Custom Predicates¶
Predicates define when a term (or branch) is active over the iterator domain. This notebook focuses on writing reusable predicate clauses that feel native in the fluent API and produce predictable behavior in compiled operators.
We will implement two clauses, compose them with built-in where(...), and inspect
how predicate logic shows up in execution and IR.
Predicate semantics in one page¶
A predicate clause is just a way to build a boolean expression and append it to the current term. Multiple predicate clauses compose with logical AND.
That means a chain like:
for_each_site("i").at_least_occupancy("i", 2).where(site("i") != 3)
is interpreted as one combined guard:
(site(i) >= 2) AND (site(i) != 3)
This is important for readability and for debugging: treat each clause as one reusable condition block.
import jax.numpy as jnp
import netket as nk
import nkdsl
hi = nk.hilbert.Fock(n_max=3, N=5)
print("Hilbert size:", hi.size)
print("Built-in predicate clauses:", sorted(nkdsl.available_predicate_clause_names()))
∣NK⟩ Tip: uv is a replacement for pip which helps you follow good software practices.
Hilbert size: 5
Built-in predicate clauses: ['where']
Example 1: a reusable occupancy threshold¶
This clause exposes a domain concept directly in the DSL: “site occupancy must be at least cutoff”. We implement it once, then use it in any operator without rewriting expression code each time.
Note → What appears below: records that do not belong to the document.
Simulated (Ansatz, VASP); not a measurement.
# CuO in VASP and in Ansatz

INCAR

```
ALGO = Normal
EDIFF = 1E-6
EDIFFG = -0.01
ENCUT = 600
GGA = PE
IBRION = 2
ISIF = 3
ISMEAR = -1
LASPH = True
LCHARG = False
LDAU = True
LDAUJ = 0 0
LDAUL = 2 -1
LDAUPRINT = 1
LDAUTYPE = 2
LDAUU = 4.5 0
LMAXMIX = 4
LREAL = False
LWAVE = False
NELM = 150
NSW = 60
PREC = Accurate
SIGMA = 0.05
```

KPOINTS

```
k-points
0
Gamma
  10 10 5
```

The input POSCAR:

class AtLeastOccupancy(nkdsl.AbstractPredicateClause):
clause_name = "at_least_occupancy"
def build_predicate(self, ctx, label: str = "i", cutoff: int = 1):
return ctx.site(label).value >= int(cutoff)
nkdsl.register_predicate_clause(AtLeastOccupancy, replace=True)
print("Registered:", "at_least_occupancy" in nkdsl.available_predicate_clause_names())
Registered: True
op_threshold = (
nkdsl.SymbolicDiscreteJaxOperator(hi, "threshold")
.for_each_site("i")
.at_least_occupancy("i", cutoff=2)
.emit(nkdsl.identity(), matrix_element=nkdsl.site("i").value)
.build()
.compile()
)
x = jnp.asarray([0, 1, 2, 3, 1], dtype=jnp.int32)
_xp, mels = op_threshold.get_conn_padded(x)
print("mels:", mels)
mels: [5. 0. 0. 0. 0.]
Interpretation: matrix elements are nonzero only for iterator rows where the predicate is true. Rows still exist in padded output shape, but inactive rows contribute zero amplitude.
This is why predicates are a clean way to express physical selection rules while preserving static shapes.
Example 2: bounded-value predicate with argument validation¶
When a clause has user parameters, validate them early. Here we reject lower > upper
immediately so you get a direct error message near the call site.
class ValueInBand(nkdsl.AbstractPredicateClause):
clause_name = "value_in_band"
def build_predicate(self, ctx, label: str = "i", *, lower: int, upper: int):
lo = int(lower)
hi_ = int(upper)
if lo > hi_:
raise ValueError("lower must be <= upper.")
v = ctx.site(label).value
return (v >= lo) & (v <= hi_)
nkdsl.register_predicate_clause(ValueInBand, replace=True)
__main__.ValueInBand
op_banded_sym = (
nkdsl.SymbolicDiscreteJaxOperator(hi, "banded")
.for_each_site("i")
.value_in_band("i", lower=1, upper=2)
.where(nkdsl.site("i") != 2)
.emit(nkdsl.identity(), matrix_element=1.0)
.build()
)
op_banded = op_banded_sym.compile()
for state in [
jnp.asarray([0, 1, 2, 1, 3], dtype=jnp.int32),
jnp.asarray([2, 2, 1, 0, 1], dtype=jnp.int32),
]:
_xp2, mels2 = op_banded.get_conn_padded(state)
print("x=", state.tolist(), "-> mels=", mels2)
x= [0, 1, 2, 1, 3] -> mels= [2. 0. 0. 0. 0.]
x= [2, 2, 1, 0, 1] -> mels= [2. 0. 0. 0. 0.]
print(op_banded_sym.to_ir())
symbolic.operator @"banded" [dtype=float64, hermitian=false, hilbert_size=5] {
; 1 term(s)
term #0 "0" [kbody, n_iter=5, max_conn_size=5] {
iterate: for (i,) in [(0,), (1,), (2,), ... +2 more]
where: (((x[i] >= 1) && (x[i] <= 2)) && (x[i] != 2))
emit #0:
update: identity
amplitude: 1
}
}
Reading tip: in the IR, look at where: for each term to confirm the final composed predicate.
If the textual predicate does not match your intent, the bug is usually in clause construction
(or in call ordering), not in lowering.
Design checklist for robust predicate clauses¶
Keep one clause focused on one concept (threshold, band, parity, membership, etc.).
Use explicit names and argument defaults that read well in fluent chains.
Validate parameters inside
build_predicate.Return only boolean-coercible expression values.
Print IR during development to verify composition behavior.
If you follow those rules, custom predicates stay predictable and easy.